We all prayed together and we could hear our friend and neighbor boy David asking the way of life too. “O my Savior, save me” he was saying, so Father continued to pray and Aunt Laura the dear mother was heard too as she said, “My dear Redeemer, do save my precious boy for Jesus’ sake!” At the close of father’s prayer we all sang again, “Alas and did my Savior bleed and did my Sovereign die.” Aunt Laura and mother shouted praises to god and father exhorted David and then and there he believed in Jesus our Savior and his mother’s Savior. O! what a happy day we were all having.
By this time the old clock on the mantel was about ready to strike off 12 o’clock and mother suggest to father and I that we return home. “No, no!” said Aunt Laura and David, “stay and we will have some dinner.” Father got the old bible and read to David and I from the Gospel of John 14th chapter and talked and explained to us from this chapter. It made such a deep and lasting impression on my mind that it has ever since been my favorite chapter in the New Testament. O what true comfort and consolation the words of Jesus my Savior gave me then and there and all along through life. Listen at Jesus, “Let not your heart be troubled; ye believe in God, believe also in me. In my Father’s house are many mansions: if it were not so, I would have told you. I go to prepare a place for you. And if I go and prepare a place for you, I will come again and receive you unto myself; that where I am, there ye may be also.” Oh how charming and encouraging are those words of the Master.

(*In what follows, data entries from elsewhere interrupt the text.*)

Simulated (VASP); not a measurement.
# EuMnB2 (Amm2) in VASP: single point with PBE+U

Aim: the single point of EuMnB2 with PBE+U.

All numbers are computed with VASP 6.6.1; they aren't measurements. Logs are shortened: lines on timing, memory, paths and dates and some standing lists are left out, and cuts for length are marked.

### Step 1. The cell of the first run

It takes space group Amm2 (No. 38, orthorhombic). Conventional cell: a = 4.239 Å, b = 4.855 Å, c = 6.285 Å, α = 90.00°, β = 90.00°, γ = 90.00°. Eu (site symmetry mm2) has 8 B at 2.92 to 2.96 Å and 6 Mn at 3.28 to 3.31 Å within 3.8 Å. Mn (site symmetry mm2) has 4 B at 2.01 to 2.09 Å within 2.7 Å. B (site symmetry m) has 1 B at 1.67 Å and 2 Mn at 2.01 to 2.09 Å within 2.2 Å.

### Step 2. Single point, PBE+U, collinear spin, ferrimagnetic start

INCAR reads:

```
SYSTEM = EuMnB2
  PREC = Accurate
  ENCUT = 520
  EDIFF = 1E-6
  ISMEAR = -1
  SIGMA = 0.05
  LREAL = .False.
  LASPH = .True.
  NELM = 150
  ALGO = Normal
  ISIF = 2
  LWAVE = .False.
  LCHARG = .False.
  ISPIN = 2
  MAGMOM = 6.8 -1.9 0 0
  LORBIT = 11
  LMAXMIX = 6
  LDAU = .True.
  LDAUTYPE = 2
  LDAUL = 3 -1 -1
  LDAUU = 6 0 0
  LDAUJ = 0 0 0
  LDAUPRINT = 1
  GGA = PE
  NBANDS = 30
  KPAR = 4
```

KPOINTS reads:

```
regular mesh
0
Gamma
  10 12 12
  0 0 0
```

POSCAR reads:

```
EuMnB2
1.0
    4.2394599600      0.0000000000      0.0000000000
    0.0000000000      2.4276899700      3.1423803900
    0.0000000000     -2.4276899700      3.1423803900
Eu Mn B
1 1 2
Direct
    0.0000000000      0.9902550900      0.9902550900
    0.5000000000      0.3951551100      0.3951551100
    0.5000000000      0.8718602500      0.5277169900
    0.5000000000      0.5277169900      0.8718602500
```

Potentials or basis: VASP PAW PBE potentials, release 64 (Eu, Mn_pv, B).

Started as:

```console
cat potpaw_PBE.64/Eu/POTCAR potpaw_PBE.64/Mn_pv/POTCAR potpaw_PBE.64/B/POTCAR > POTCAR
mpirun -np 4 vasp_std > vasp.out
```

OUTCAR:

After dinner, I suggested that we all go down to Uncle John Kidwell’s who only lived about a half mile below, as old Aunt Nellie could not go out to church on account of rheumatism and their only son Frank was quite shy and he too being about my own age and a lost sinner I was quite anxious about his soul now. So we all got ready and off we went to Uncle John’s: my father, mother, Aunt Laura, and David and I. When we all arrived Uncle John, Aunt Nellie and Frank were just getting up from dinner and had a good warm fire in the sitting room into which we were all cordially invited. We told them what the Lord had done for us that day and that we were not willing to have all the good feasts alone, but had come down to ask the good Lord to share the rich blessing with them too. So we all sang together that old song, “Jesus lover of my soul” and father led in prayer and then we sang “Am I a soldier of the cross” and Uncle Kidwell led in prayer. Then we sang “O for a closer walk with God.” Aunt Nellie got so happy that her soul ran over and kindled all the rest and all of us received a precious blessing from the Lord. Frank became penitent and while he died not believe then and there gave himself wholly to the Lord Jesus Christ in the near future.
O what a glorious precious and happy day indeed was this to my poor soul! This 26th day of January 1866 to me was and is the happiest day in all my life. Because I was spiritually born anew to see and realize what I am and know that Jesus is really my personal Savior and that I am his and his mine forever more. Thanks be to God forevermore!
Thus was spent the first day of my new birth into the kingdom of my Redeemer. Twas the blood of Jesus my Savior and his Holy Spirit that led me in this everlasting way of life. I will ever praise the name of Jesus for such spiritual and praying parents that good Lord used in leading me a poor rebellious prodigal son to see the light of his truth. O, that I may ever lean on the strong arm of my blessed Savior for grace to overcome all the crosses and temptations in this sinful old world of sin.
The Devil has often succeeded in tempting me and gaining the victory over me, and in robbing my poor soul of a thousand joys I might have enjoyed, but he never has, nor can he drive me from this sweet communion with God the Father through the Lord Jesus Christ my Savior on this 26th day of January 1866.
Why? Because Jesus washed me in his own precious blood and saved me then and there. My faith in Christ Jesus was sufficient. He did all the rest and my soul found him and he embraced me in his everlasting arms of mercy and I said in my heart of hearts, “Thanks be to God for his victory through our Lord Jesus Christ.”